2016 was a weird ol’ year. Some bits were quite ok, but not to be pessimistic, most was pretty rubbish. It was a year where my family had plenty of personal challenges and stresses, along with political events and changes that had (and are yet to have) world-wide significance. To be honest, even though I try to think positive, 2016 was a year I’m looking forward to leaving behind. Looking back at my intentions last January, I’m not even sure I achieved much – my plan for 365 running miles definitely didn’t happen, for starters. But, you know, I’m not going to be so hard on myself. I saw something on Instagram that said something along the lines of ‘I’m not doing resolutions, because I know I’m doing the best I can’.
So I’m kind of going into 2017 with that mindset. Do the best you can. Having said that, I don’t want to use that as an excuse when I just don’t feel like it. I don’t want to get to the end of 2017 and think ‘what could I have achieved if I put more effort in’. I want to enjoy my year without putting too much emphasis on what I ‘should’ be doing, but then I don’t want to let the year pass me by again. I know it’s so easy on social media to compare, and I don’t want to be doing that, but when so many people are listing their ‘amazing experiences’ from the past year on Dec 31st, and I’m sitting here thinking ‘I survived it and I’m glad it’s over’, it’s hard not to feel that I must be doing something wrong.

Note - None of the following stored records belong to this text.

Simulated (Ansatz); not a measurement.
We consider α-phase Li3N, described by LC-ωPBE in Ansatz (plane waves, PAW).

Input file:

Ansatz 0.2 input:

I’m not going to make resolutions. I know the person I want to be, and I know the life I want. I don’t need to start 2017 with a long list of unachievable targets to hit. I want to find my passion. I want to be that bright spark of energy. I want to feel unstoppable. I know a lot of people don’t make resolutions, but pick a word for the year instead. My word came to me straight away – it’s not glamorous or fun, but it was the first word I thought of when thinking about what I want 2017 to be like. I’ll reveal my word in another blog, but I’ve been saying it to myself since Christmas, in an attempt to end 2016 with good intentions and it’s been working so far!
A few days ago, my mum showed me something that popped up on her Facebook memories from years before. It was a blissfully unaware ‘happy new year’ message from a January before a particularly painful year. Our lives were never to be the same again after that status, and yet my mum’s message for the start of the year was so full of hope and optimism. It made me realise how we really don’t know what’s around the corner. We really should treasure every day as if it’s our last – treasure your loved ones, don’t stress over the things that really don’t matter, and make the most of the time you have with people.
So, instead of the usual resolutions, I’m looking forward to a fresh start for 2017, time spent wisely, more love, more laughs, more life in my days.